Here, Pfizer will be required to make supplemental disclosures as a result of the Proposal. For instance, as part of the 2001 Proxy Materials, Pfizer will be forced to include statements and appropriate disclosures about the fee the proxy advisory firm will receive. Disclosures about the processing fees that the proxy advisory firms pay to be placed on the ballot will also have to be included in the 2001 Proxy Materials. In the year 2002 Proxy Materials, the Proposal will require Pfizer to include the proxy advisor’s analysis on all proxy questions. As a result, the Proposal will require Pfizer to include disclosures to make clear that the analysis provided by the proxy advisory firms is not that of management and does not constitute the recommendations of Pfizer’s board of directors. Therefore, the Proposal, if implemented, will require Pfizer to make supplemental disclosures in its proxy materials that would not otherwise be required by any applicable laws or regulations.

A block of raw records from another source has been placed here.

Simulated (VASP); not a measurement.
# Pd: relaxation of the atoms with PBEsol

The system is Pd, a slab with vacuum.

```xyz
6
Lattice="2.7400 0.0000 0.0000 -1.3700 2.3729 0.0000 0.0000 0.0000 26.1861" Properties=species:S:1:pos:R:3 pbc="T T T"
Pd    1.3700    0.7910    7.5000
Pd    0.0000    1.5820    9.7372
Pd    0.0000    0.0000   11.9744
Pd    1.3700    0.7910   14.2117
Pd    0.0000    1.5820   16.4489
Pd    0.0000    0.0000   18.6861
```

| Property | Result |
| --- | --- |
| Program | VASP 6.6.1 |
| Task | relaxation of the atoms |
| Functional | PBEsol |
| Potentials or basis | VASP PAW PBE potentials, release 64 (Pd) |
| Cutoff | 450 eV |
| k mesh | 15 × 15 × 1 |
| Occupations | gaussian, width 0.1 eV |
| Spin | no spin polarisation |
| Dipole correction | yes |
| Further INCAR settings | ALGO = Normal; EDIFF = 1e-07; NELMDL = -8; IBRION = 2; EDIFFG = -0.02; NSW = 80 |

Applying the Johnson Controls analysis, the Proposal may be omitted because the subject matter underlying the supplemental disclosures described above relates to Pfizer’s ordinary business. First, Pfizer will have to make satisfactory disclosures to clarify which recommendations are those of its board of directors and which are those of the proxy advisory firm. As described above in Section I.B., the proxy advisory firm’s ability under the Proposal to offer advice on all proxy questions impinges on the responsibility of Pfizer’s directors to provide recommendations to Pfizer stockholders and, hence, impedes the ordinary business operations of the Company.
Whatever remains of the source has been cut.